Given a finitely generated group $G$, define an encoding of $G$ to be a one-to-one function $\Phi:G\to \bigcup_n \{0,1\}^n$ that sends each group element to a unique finite word. For $a,b\in G$, assuming that $\Phi(ab)$ can be computed from $\Phi(a)$ and $\Phi(b)$, my question is: is there a classification for groups where there exists an encoding $\Phi$ such that $\Phi(e_ia)$ can be computed in constant time by a multi-tape Turing machine from $\Phi(e_i)$ and $\Phi(a)$ where $e_1,\ldots,e_n$ is some choice of generators and $a\in G$.
For example, $\mathbb Z$ has such an encoding. Expanding the encoding to allow strings with letters $\{0,1,*\}$, we can represent an element in $\mathbb Z$ as $\cdots 000*11\cdots 1\underline{1}000\cdots$ with the appropriate number of $1$s to the right or the left of $*$ for positive or negative values and $\underline{\phantom{a}}$ indicating the position of the head of the Turing machine. Then we just add or remove a $1$. Similarly, using multiple tapes, we can encode $\mathbb Z^n$. Using symbols $\{a,b,a^{-1},b^{-1}\}$ we can represent the free group on $\{a,b\}$ by just writing down its usual representation as words. We could also, for instance, encode the group $\langle a,b \mid aaa=e\rangle$. (For each of these examples, the head of the Turing machine should be left at the end of each encoding, otherwise the algorithm may not be constant time.) However, I'm not sure of more complicated examples.

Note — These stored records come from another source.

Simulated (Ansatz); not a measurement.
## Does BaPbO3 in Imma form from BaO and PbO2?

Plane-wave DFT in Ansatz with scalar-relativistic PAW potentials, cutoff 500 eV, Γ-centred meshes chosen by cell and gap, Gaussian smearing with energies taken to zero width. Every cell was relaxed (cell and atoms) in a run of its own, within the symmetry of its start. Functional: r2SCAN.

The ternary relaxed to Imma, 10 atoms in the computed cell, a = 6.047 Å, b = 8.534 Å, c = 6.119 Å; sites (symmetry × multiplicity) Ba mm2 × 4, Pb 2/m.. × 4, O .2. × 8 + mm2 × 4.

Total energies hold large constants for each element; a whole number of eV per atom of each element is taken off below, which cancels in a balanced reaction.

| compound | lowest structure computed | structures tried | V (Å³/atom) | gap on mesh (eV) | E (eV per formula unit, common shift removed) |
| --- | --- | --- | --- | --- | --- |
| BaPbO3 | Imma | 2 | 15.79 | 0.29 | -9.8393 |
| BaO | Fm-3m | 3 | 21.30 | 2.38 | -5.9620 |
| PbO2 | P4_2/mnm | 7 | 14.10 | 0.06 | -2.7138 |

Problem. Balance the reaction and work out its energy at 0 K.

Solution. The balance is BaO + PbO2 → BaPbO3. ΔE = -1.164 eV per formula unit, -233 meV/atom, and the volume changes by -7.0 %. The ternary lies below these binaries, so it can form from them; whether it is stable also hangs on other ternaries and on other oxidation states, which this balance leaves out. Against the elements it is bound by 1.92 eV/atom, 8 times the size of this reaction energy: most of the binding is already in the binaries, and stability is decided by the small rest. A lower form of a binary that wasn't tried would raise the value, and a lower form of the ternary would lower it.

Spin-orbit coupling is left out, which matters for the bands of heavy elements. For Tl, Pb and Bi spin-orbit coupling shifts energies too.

I believe that operating on all encodings rather than directly on the encoding produced by representations in terms of generators makes this question distinct from ``groups where a multi-tape Turing machine can compute the application of a generator $e_i$ to a word $w=w_1\cdots w_n$ when given the input $\cdots 000.w_1\cdots w_n00\cdots$,'' but I don't have an example of a group where there exists a more computationally efficient encoding than just writing down the word in terms of generators.
I am also curious about the more general context of simultaneously constant-time operations on sets. For instance, on $\mathbb Z$, the function $f(x)=x+1$ can be accomplished in constant time by encoding $x$ as a string of $x$ $1$s. Similarly, the operation $g(x)=2x$ can be accomplished in constant time by encoding $x$ in binary. In binary $f(x)$ cannot be computed in constant time, and when written as $x$ $1$s, $g(x)$ cannot be computed in constant time. Does there exist an encoding of $\mathbb Z$ such that both $f$ and $g$ can be computed in constant time? Is there a name for such collections of operations?